Crash Course In Modern Hardware

R

Roedy Green

If it actually has spend time JIT compiling why should it go
back to interpreting?

Let us say you dynamically load a class that overrides methods that
the JIT had provisionally treated as final and had inlined.

It has to do some pretty fancy footwork. It has to UN-inline all that
code, turn it back into byte code, then rejit it.

The problem has been solved, but it seems to me to be intractable.
There is no simple correspondence between machine code and byte code.
Data could be cached in registers. I am blown away that it works at
all, much less works reliably.

You'd think the one saving grace is the points where you have to rejit
always occur at a call boundary. But there is no such guarantee on the
other threads.

I love to see a webinar on how they pulled this off. Perhaps the JIT
machine code is quite constrained to make this possible.
 
R

Roedy Green

How would you implement an interpreter to avoid executing a totally
unpredictable branch for each instruction?

In my Forth interpreter, I arranged things so that branches fell
through on the usual case.

Think in terms of FORTH chips, that have the interpreter in hardware.
They can do things like maintain branch history, and overlap RET on
any instruction.

A Java Byte code machine with most of the interpreter in hardware
might be a better architecture since the code is so much more compact.
 
R

Roedy Green

L1 cache is more in the 32-64KB range. Basically 32 KB for a Core2
Intel, 64 KB for the AMD equivalent. That's for code; you have the
same amount in data.

This suggests the CPU makers should make simpler CPUs, and turn the
real estate over to a bigger cache, or focus all the smarts in the CPU
on carrying on while a load is stalled.

Perhaps it is a marketing problem. People don't realised the value
of extra static RAM cache. They go for incremental Ghz numbers.
 
L

Lew

Roedy said:
It has to do some pretty fancy footwork. It has to UN-inline all that
code, turn it back into byte code, then rejit it.
...
I love to see a webinar on how they pulled this off. Perhaps the JIT
machine code is quite constrained to make this possible.
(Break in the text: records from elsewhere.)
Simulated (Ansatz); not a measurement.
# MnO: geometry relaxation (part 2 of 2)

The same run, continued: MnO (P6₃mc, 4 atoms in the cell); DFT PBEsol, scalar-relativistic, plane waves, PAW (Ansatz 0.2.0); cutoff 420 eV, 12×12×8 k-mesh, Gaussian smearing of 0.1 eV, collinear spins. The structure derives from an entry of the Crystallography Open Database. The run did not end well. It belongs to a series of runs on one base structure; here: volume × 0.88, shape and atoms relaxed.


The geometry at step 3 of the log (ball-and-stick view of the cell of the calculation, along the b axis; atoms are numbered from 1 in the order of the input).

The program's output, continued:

They never lose the bytecode, so they don't have to "turn it back" at all;
it's already there. The clever thing they did was let it happen in mid-stroke
on the stack, that is, even in the midst of a loop it can jump back to the
interpreted version or to a newly-compiled version. If the latter, the new
compilation occurs in the background from the never-erased and therefore
never-needs-to-be-reconstructed bytecode just like the original one did. The
same quick-jump trick moves execution from the interpreted or
previously-compiled version to the new one.

The links I provided upthread touch on this feature.
 
D

Dacong Yan

Lew said:
Nothing in any spec prevents it from doing so, but I am skeptical
about whether any implementations would do so.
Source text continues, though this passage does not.